FORMER Higher and Tertiary Education minister Jonathan Moyo will this week launch a book that will allegedly demonstrate how last year’s elections were rigged in favour of President Emmerson Mnangagwa.
Moyo, a former Zanu PF’s election strategist, reviewed a number of alleged irregularities before, during and after the polls and the findings form the basis of the book titled Excelgate.
He contends that opposition MDC Alliance candidate Nelson Chamisa beat Mnangagwa in the polls, but could not be declared the winner after the military allegedly intervened.
In the book set to be launched simultaneously in Harare, South Africa, Europe and the United States, Moyo claims the military played a key role in ensuring a Mnangagwa victory.
“All told, it is clear from the foregoing that the military had a rigging conspiracy or that it colluded with (the Zimbabwe Electoral Commission) Zec through (chairperson Priscilla) Chigumba and the (Constitutional Court) ConCourt via (Chief Justice Luke) Malaba,” reads an extract from the book.
“Results for the presidential and the National Assembly elections were transmitted using different routes from the ward collation centre.
‘While the destination for the National Assembly election results was the constituency centre, the presidential results were forwarded to the district centre for onward transmission to the national command centre in Harare,” he added, quoting Zec allegedly making the admission.
Moyo said he got most of the information from Zec officials, among other sources.
“My special gratitude goes to 11 unnameable Zec staff members and three Zec commissioners whose direct and indirect assistance to me was invaluable beyond description,” he added.
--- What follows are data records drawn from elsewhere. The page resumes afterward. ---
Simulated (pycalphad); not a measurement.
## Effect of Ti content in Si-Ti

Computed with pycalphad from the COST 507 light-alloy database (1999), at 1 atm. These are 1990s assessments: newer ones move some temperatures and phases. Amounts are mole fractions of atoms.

“ It is unfortunate but understandable that none of them wishes to be acknowledged by name.”
Moyo also wrote that Vice-President Constantino Chiwenga led the 2017 coup as he was afraid of being charged for treason.
Prior to the coup Chiwenga issued a statement ordering then president Robert Mugabe to stop purge against war veterans in Zanu PF. Zanu PF described the statements as treasonous.
“Some have claimed that the coup was triggered by the dismissal of Mnangagwa from the position of Vice President on November 6, 2017,” Moyo wrote.
“Again, this is far-fetched notwithstanding Mnangagwa’s ‘I will be back’ press statement he released on November 3, 2017.
“Others have alleged Mugabe’s refusal to meet Chiwenga on November 13 was the trigger of the coup. There was no refusal.
“The issue was about finding a mutually convenient time, and the expectation was that the meeting would be on Wednesday November 12, which turned out to be the day of the military coup.”
Moyo also dismissed claims that the coup was necessitated by the G40 faction that hadcoalesced around then first lady Grace Mugabe and that it was to target “criminals around Mugabe”.
He also describes claims that former police commissioner general Augustine Chihuri had attempted to arrest Chiwenga upon arrival from China as false.
Moyo said there was no grain of truth in allegations that Mugabe wanted to make Grace his successor, claiming instead, the late veteran leader wanted former Defence minister Sydney Sekeramayi to succeed him.
“But of course, it was convenient propaganda to claim that Grace was on the verge of taking over.
“On the other hand, the proposition that stopping Grace from succeeding her husband required a military coup was necessary and was a ludicrous excuse.”
Moyo claimed that in his book, there were points were he showed how the military used Zec to “steal the elections”.
“In this book, I show how the military used Zec to steal Zimbabwe’s presidential election from main opposition leader Nelson Chamisa who received 66% of the vote, to benefit Mnangagwa whose actual tally was 33%,” he said.
“The irrefutable evidence is overwhelming and beyond rational disputation. It is an open and shut case,” Moyo claimed.
Moyo claimed Foreign Affairs Minister Sibusiso Moyo, reporting to Chiwenga led the army manipulation of Zec systems.
Zanu PF spokesperson Simon Khaya-Moyo said he would not comment on a book he had not read.
“l cannot comment on something that I have not seen,” he said.
Government spokesperson Nick Mangwana rubbished the book and confirmed he had seen Moyo’s claims.